THE House of Representatives Committee on Public Accounts on Tuesday resolved to commence full investigation into its 6th Session Committee on Power over the payment of N31m to it by the National Electricity Regulatory Commission for capacity training of its members with no evidence that the training ever took place.
The amount in question was reportedly paid to a personal aide of the Committee at that time in two instalments of N18m and N13million respectively.
The resolution was made by the Committee Chaired by Honourable Solomon Adeola Olamilekan when the Chairman of the Electricity Regulatory Commission, Dr Sam Amadi along with top officials of the Commission appeared before it over the financial queries raised against it by the office of the Auditor General of the Federation which covered between 2009 and 2010 respectively.

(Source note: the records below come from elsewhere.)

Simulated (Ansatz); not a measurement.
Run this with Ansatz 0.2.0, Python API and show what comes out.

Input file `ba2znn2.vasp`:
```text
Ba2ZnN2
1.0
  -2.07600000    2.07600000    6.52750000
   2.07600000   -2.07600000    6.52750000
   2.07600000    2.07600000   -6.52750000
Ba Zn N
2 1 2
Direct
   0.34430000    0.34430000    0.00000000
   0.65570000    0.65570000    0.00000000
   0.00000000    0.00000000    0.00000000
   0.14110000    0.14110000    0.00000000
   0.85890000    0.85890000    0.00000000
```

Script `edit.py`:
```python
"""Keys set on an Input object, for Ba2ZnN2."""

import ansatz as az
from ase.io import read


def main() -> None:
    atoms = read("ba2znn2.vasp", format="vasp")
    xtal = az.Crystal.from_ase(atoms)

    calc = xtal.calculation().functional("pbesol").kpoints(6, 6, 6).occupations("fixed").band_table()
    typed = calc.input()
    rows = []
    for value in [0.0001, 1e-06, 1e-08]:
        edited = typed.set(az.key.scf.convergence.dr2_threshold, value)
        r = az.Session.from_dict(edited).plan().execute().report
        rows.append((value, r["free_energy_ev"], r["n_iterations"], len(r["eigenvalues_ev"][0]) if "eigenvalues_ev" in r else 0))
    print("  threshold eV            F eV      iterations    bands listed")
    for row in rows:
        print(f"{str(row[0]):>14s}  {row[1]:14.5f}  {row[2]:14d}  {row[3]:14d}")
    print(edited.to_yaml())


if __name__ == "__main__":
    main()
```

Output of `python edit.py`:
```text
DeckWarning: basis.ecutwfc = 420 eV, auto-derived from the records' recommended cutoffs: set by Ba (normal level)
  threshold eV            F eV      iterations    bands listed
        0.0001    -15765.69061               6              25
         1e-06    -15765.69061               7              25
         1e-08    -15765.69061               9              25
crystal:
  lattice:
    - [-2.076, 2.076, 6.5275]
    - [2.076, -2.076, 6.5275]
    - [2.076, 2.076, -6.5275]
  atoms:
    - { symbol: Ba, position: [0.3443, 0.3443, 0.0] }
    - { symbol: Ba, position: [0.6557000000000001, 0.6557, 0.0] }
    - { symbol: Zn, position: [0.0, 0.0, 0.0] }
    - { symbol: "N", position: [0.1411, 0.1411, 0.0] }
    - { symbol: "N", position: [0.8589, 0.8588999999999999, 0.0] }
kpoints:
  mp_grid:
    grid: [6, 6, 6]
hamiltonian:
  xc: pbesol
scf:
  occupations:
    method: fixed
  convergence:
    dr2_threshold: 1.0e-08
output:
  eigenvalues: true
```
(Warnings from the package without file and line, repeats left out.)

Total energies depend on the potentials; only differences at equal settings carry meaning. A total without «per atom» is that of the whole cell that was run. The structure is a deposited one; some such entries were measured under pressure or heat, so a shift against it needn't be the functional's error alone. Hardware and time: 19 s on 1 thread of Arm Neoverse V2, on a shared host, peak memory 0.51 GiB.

The Auditor General’s query revealed that the amount was collected by an aide to the Chairman of the Committee for the members to attend a capacity training workshop overseas but with no evidence that the members attended the said workshop and the money was not returned to the Commission in line with financial regulations.
In a related development, the Commission was also accused of paying a sum of $5,000 to a foreign resource person through the black market despite the readiness of the Central Bank of Nigeria (CBN) to carry out the transaction on behalf of the Commission but demanded for relevant documents that would facilitate the transaction.
According to the AGF, rather than to return to the CBN with the request documents, the Commission took the amount from the CBN and gave it to a staff who went to the black market to carry out the transaction.
The Commission was also said to have bought a 100kv generator at the cost of N6m for the Secretariat of the Presidential Task Force on Electricity Reform which market value was put at between N1.5m and N2.5m without following due process.
At the hearing session, Dr Amadi admitted that the transaction and other ones as contained in the Auditor General’s query actually took place but were done before his assumption of office and as such he would only rely on available information from the staff for defence, the submission which the Committee declared as unacceptable, insisting that the Commission must account for every kobo involved.
Consequently, the Committee resolved that the Chairman of the Commission must appear before it on November 11 this year along with his predecessor in office and all the former commissioners that were in office when the transactions took place.
The Committee directed the Chairman of the Commission to come along with the name of the aide to the then Chairman House Committee on Power who collected the money, the names of the members of the Committee who benefited from the money, the amount collected each,the relevant documents on mode of payment of the money to the aide, whether by cheque or cash.
The Commission is also to furnish the committee with the name of the staff that collected the $5,000 and all documents related to the transaction and other relevant documents on the N6m generating set.
The Chairman of the Committee, Hon Olamilekan lamented that the Committee was worried that a whopping sum of N31m could be paid to an aide of a Chairman of the Committee and not the Chairman and members directly for the purported capacity training if the transaction actually took place.